More than a million flee from 150mph hurricane

Hurricane Frances churned its way toward the Bahamas today after forcing hundreds of people to flee their homes in the nearby British territory of Turks and Caicos as the Caribbean faced one of its strongest storms in years.

Hurricane Frances churned its way toward the Bahamas today after forcing hundreds of people to flee their homes in the nearby British territory of Turks and Caicos as the Caribbean faced one of its strongest storms in years.

More than million people in Florida, where a state of emergency was declared, were told the evacuate their homes.

States of emergency were also declared in Georgia and the Carolinas.

Frances is predicted to hit the US coast with winds of up to 156 mph on Friday night.

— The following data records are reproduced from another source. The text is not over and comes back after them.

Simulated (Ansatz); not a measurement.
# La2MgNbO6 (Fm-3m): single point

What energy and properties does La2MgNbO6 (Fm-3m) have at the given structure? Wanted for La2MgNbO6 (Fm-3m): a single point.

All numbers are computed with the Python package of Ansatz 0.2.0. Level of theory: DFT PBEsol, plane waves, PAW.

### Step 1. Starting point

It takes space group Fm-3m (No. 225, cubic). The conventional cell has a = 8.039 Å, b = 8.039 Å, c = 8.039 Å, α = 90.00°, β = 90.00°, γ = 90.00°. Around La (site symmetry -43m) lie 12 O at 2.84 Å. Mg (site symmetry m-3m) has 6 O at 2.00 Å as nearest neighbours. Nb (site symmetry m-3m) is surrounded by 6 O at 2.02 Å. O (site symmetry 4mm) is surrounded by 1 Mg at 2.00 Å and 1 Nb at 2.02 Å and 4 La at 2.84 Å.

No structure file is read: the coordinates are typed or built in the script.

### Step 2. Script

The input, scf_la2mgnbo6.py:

The hurricane’s lashing winds of more than 145 mph tore tin roofs off houses and plucked trees from the ground as it hit the Turks and Caicos.

No injuries were reported but hundreds fled their homes and many telephone lines were still down, said Karen Delancy, with the Turks and Caicos Emergency Management Service.

More than a dozen houses were damaged, and one woman was rescued after her house’s roof blew off, said Fire Chief Chris Gannon.

Many of the territory’s 20,000 residents ignored the call to evacuate.

Cruise ships fled the storm’s path. In the nearby Bahamas, residents scurried to collect bottles of drinking water today as dozens waited at airports. The chain of more than 700 islands has a population of about 300,000 people.

Forecasters warned Americans from Florida to the Carolinas to monitor Frances - the third major hurricane of the Atlantic season, following Alex and Charley.

Frances already could be felt in the south-eastern Bahamas this morning. Government officials were still trying to assess the damage in the southern islands.

Bahamas Prime Minister Perry Christie urged islanders to remain calm, but cautioned islanders they could see “the most intense hurricane in recorded history”.

The US embassy in Nassau evacuated about 200 non-emergency personnel and their family members, said Stacie Zerdecki, an embassy spokeswoman. Hundreds of others also fled as schools and public offices closed and bolted their doors shut.

The Bahamian islands of Eleuthera and Grand Bahamas were expected to see storm surge flooding of between six to 14 feet above normal tide levels.

For some, panic began to set when a group of residents blocked the entrance to Chelsea’s Choice Water in Nassau, grabbing bottles off trucks and offering bribes to the driver.

“It’s pandemonium. Madness!” said Tina Knowles, manager of Chelsea’s Choice, who called the police to control the crowd.

At 4pm Irish time today, the hurricane was about 55 miles south-east of San Salvador Island in the Bahamas, and about 450 miles east of Florida.

More than a million Florida coastal residents were told to flee today in advance of Frances, which could be the mightiest storm to hit the state in a decade.

Florida Governor Jeb Bush declared a state of emergency, and called up the National Guard.

The hurricane warning covered most of the state’s eastern coast. Most of the residents who were told to leave were in South Florida – 300,000 in Palm Beach County, 250,000 in Broward County and 320,000 in Miami-Dade County.

States of emergency were declared in Georgia and Florida.

Forecasters said the hurricane could hit on Labour Day holiday weekend as early as Friday night, less than three weeks after Charley raked Florida’s western coast with 145 mph winds, killing 27 people and causing billions pounds in damage.